It is easy to get disconnected from the people in your organization when you are focused on strategy, competitors, and dealing with large challenges. We forget that it is only through the people in our organization that we can realize our dreams of success.

Generosity is both a mindset and a practice. It is actively and consciously investing your time and energy into supporting, mentoring, and coaching others. When leaders focus on the growth and needs of others, they create a sense of loyalty and purpose that drives productivity, collaboration, creativity, and innovation, which translates into great business results.

Here are some ways to up your generosity…

Fostering Empathy: A Key to Unlocking Team Potential

Leading with empathy is not about just being kind. The Oxford Dictionary defines empathy as “the ability to understand and share the feelings of another”.  Satya Nadella, CEO of Microsoft, is quoted as saying that empathy is the “hardest skill we learn”. And yet it is a skill every leader should care about. Under Nadella’s empathic leadership, Microsoft has experienced significant growth and innovation.
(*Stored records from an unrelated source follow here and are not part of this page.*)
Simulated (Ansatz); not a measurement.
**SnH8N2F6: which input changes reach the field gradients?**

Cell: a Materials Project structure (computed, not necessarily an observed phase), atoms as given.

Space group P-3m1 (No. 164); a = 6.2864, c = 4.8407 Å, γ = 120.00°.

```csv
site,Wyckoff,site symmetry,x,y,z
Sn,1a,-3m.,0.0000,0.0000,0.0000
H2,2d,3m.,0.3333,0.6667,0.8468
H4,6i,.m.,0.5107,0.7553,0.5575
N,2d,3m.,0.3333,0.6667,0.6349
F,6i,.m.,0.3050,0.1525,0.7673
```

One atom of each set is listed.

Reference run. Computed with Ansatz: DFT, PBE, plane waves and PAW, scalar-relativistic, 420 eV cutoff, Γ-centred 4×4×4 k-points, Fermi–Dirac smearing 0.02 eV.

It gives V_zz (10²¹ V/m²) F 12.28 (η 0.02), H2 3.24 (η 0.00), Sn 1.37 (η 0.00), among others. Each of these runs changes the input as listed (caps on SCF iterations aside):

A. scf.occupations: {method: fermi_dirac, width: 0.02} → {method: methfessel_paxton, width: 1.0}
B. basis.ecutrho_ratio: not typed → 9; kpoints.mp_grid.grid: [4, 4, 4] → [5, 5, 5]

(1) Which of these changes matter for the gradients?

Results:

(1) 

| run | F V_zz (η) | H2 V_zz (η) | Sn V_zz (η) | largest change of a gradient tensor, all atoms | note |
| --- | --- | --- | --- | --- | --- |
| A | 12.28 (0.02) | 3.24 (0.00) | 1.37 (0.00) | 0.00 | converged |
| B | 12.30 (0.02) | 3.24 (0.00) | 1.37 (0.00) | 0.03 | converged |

Being an empathetic leader allows you to connect with your team at a deeper level. When we connect with people at a deeper level it builds trust. And trust is the foundation of great teams. When a leader builds an environment of trust, it encourages people to take risks, collaborate, try new things, share innovative ideas which leads to greater performance and increased employee engagement.

Empathy gives you the power to be a great communicator and can be leveraged to give you more influence in your relationships. This attribute enables you to “read the room” thus addressing issues proactively. Empathetic leaders can create a supportive and understanding environment where everyone feels valued and heard.

Being empathetic enhances self-awareness by allowing us to understand and adapt to others’ emotions effectively. It’s like having a finely tuned antenna for picking up on subtle cues in conversation and adjusting our behavior accordingly. Recognizing when others are feeling down or need support is crucial, as it helps us connect on a deeper level and respond appropriately to their needs. This level of empathy fosters a more supportive and understanding environment in both personal and professional settings.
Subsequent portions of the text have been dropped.